Spartans hiring consulting firm to fill stadium seats

Originally appeared in the Silicon Valley/San Jose Business Journal Feb. 25, 2011

By Eli Segall

Spartan Stadium can hold tens of thousands of people, but for years, the home field of San Jose State University’s football team has struggled to fill seats.

School officials want to lure more fans — and more money — by hiring a sports consulting firm to sell SJSU tickets.

The proposal comes as universities nationwide face steep budget cuts and as some eliminate sports teams, including the University of California, Berkeley, which plans to cut baseball and men’s gymnastics.

SJSU earns about $1 million a year from ticket sales, and the added effort could also bring more sponsorships to the school and more people to the downtown area for leisure activities.

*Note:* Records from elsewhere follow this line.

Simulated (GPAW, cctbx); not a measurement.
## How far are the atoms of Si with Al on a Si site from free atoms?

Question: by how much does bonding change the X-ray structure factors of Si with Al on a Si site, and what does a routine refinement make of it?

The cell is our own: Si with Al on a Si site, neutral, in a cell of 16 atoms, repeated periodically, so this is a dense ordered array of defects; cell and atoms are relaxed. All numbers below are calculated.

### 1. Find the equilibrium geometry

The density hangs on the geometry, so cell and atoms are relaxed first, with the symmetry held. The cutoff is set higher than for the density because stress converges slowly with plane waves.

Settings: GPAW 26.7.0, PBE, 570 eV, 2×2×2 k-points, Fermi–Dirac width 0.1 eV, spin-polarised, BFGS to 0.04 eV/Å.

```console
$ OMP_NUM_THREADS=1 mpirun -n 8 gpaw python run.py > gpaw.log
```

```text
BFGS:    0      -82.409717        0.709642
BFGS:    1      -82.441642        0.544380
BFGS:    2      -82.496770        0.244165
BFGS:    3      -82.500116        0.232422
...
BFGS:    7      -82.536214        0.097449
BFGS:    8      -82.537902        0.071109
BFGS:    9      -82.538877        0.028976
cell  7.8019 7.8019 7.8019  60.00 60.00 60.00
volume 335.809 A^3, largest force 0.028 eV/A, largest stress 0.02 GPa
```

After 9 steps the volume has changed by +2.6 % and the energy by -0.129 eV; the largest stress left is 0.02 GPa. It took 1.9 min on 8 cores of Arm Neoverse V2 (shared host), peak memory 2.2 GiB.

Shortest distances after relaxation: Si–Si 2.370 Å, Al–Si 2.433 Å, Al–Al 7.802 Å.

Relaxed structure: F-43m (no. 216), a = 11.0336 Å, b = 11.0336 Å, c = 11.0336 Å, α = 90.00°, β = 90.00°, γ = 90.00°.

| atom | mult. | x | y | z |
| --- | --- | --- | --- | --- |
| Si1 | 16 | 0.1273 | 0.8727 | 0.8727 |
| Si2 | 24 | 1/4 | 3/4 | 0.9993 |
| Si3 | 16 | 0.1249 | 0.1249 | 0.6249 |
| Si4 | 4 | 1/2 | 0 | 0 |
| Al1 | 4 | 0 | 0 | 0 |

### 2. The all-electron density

University officials are currently in talks to sign a multi-year contract with IMG College, a division of New York-based IMG Worldwide. Terms of the deal could be finalized by early March, said John Poch, SJSU deputy director of athletics.

The university issued a request for proposal this past December seeking an outside firm to sell tickets for football and men’s and women’s basketball. In the request, SJSU said it would grant a three-year contract with an option for an additional two years.

According to Poch, IMG would sell tickets for all of SJSU’s ticketed sports.

Ticket sales are currently handled by SJSU Athletics Department employees, but there are no full-time salespeople. Under the deal with IMG, up to five company employees would work out of the SJSU athletics office selling tickets full-time, Poch said.

Mark Dyer, senior vice president of Winston-Salem, N.C.-based IMG College, did not return a phone message seeking comment.

Poch said the Bay Area is a “very saturated pro sports market” that includes two professional football teams and competing programs at Stanford University and UC Berkeley. This heightened competition means SJSU has to be “more aggressive” with ticket sales, he said.

Among other things, he said there are about 120,000 SJSU alumni in Santa Clara County alone, and salespeople could target them and local corporations.

Ticket sales generated about $936,000 of revenue at SJSU in the year ending June 30, 2010, down 22 percent from $1.2 million a year earlier, according to the most recently available data.

Outside help

The deal with IMG would not be the first time SJSU hired an outside firm to generate sports revenue. The university has used outside consultants since the late 1990s to sign sponsorship and marketing deals.

Learfield Sports, based in Plano, Texas, currently performs that work through a unit called Spartan Sports Properties. Learfield has two employees working full-time out of the SJSU athletics office in San Jose and signing deals for the school.

Steve Borland, general manager of Spartan Sports Properties, said increased ticket sales could help the university land more sponsors.

SJSU had roughly $256,000 of revenue from royalties, licensing, advertisements and sponsorships in the year ending June 30, 2010, compared to $266,000 a year earlier, according to the university.

“The more fans there are,” Borland said, “the most interest corporate America has.”

Big bucks in football

Spartan football brings in the most money of any sport at SJSU and accounts for 86 percent of the university’s ticket sales. Altogether, the team had roughly $2 million of operating revenue in the year ending June 30, 2010, but it also had about $5.3 million in expenses and posted a $3.2 million deficit.

The team’s largest source of revenue, about $808,000, was tickets. The largest expense, at $1.85 million, was coaching salaries, benefits and bonuses.

Meanwhile, the football team has had one winning season since 2001 and posted an average home game attendance of roughly 14,460 in that period. Spartan Stadium holds about 30,500 people.

Sports programs eyed at some schools

It’s not uncommon for university sports teams across the U.S. to post operating deficits, but some programs have been eliminated recently amid campus-wide budget woes. UC Berkeley, for instance, announced last September that it would cut five teams in a move that would save $4 million per year. The school had been criticized for providing up to $14 million of annual subsidies for athletics.

In early February only two of those programs were cut after supporters raised up to $13 million.

Roger Noll, a Stanford economics professor who focuses on sports, said universities in general have found ways to earn more sports revenue in recent years, such as expanding a facility’s concession areas or adding luxury boxes. However, he said, expenses rose too quickly at many of those schools.

Among other things, some universities now pay their head football coach several millions of dollars per year or spend heavily on stadiums. UC Berkeley, for one, is in the midst of a $321 million project renovating Memorial Stadium, which was built in 1923.

“They have not gotten the costs under control,” Noll said of schools in general.